Transformational
Coaching: Reinventi
ng Yourself
By Tony Stoltzfus
Over the years I’ve coached a number of
individuals through the process of completely reinventing themselves. For
instance, one leader’s goal was “to move from being a critical and demanding
boss to one who was approachable, kind and built strong relationships with the
leaders around him.” That’s a real goliath to take on in the latter half of
one’s life! However, over the course of six months he actually succeeded in
altering the fundamental way he related. A feedback process confirmed that to
his peers, he was a different person. How did that happen? And what can we
learn from those stories about how to reinvent ourselves when the time comes to
do it?
Here are four principles of reinventing
yourself that you can use in your own coaching:
1. It
takes a teachable moment.
People don’t just wake up one day and say, “I think I’ll become a totally
different person!” It takes a powerful experience to motivate a person to make
this kind of change. In the example above, it was a feedback process that shook
the leader’s self-perceptions to the core. I’ve seen this kind of change spring
out of being fired from a job, from relational breakdowns, or from
God-generated wilderness seasons (where God removed activity from a person’s
life to force them to deal with their own identity.) As a coach, be alert to
major shaping events, and help your clients leverage them for personal
transformation instead of just surviving them. Our greatest challenges contain the
seeds of our greatest opportunities for personal growth.
2. Keep
coaching by staying action oriented.
I once coached an individual through his desire to “come alive emotionally”
after he had squelched his feelings for years. It would have been easy to go
into counseling mode, seek the roots of the problem and offer inner healing.
Instead, we stuck to a coaching approach by keeping it practical and action
oriented. And it worked! Each week we developed new ways he could live every
day like a person who enjoyed life instead of hiding from it; such as positive
confessions, disciplined stopping to smell the roses, and letting go of a
little money each week instead of hoarding it. As those actions were practiced
as habits, they slowly brought in a new reality in his mind and emotions.
3. Behaviors
change when beliefs are shaken.
What we do always seems reasonable in our own eyes. Our conduct, no matter how
irrational it seems to others, looks reasonable within our own belief systems.

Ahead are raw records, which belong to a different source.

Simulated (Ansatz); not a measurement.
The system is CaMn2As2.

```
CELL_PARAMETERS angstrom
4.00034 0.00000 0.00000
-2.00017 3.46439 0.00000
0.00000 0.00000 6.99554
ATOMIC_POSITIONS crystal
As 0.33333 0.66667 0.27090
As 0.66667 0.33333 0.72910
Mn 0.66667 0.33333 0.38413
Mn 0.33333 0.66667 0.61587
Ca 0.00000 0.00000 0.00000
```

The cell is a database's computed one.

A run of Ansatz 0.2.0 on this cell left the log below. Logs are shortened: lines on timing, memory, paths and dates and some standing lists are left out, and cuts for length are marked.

That belief system must first be shaken before change will occur. If a leader
thinks he is really great at facing conflict (even if everyone around him knows
different), no lasting change will occur until that belief is challenged. God
will supply the challenge through life circumstances. As a coach, look for
events that shake a person more than seems called for by what happened. It may
be honest feedback from friend, tasting the consequences of our actions, or
simply seeing that our belief system can’t cut it in real life. We all have unbiblical
beliefs – things like, “I can’t change,” or “I have to keep things under
control,” or “I need to protect myself from getting hurt.” When you see God
putting his finger on an area, don’t settle for merely changing the actions.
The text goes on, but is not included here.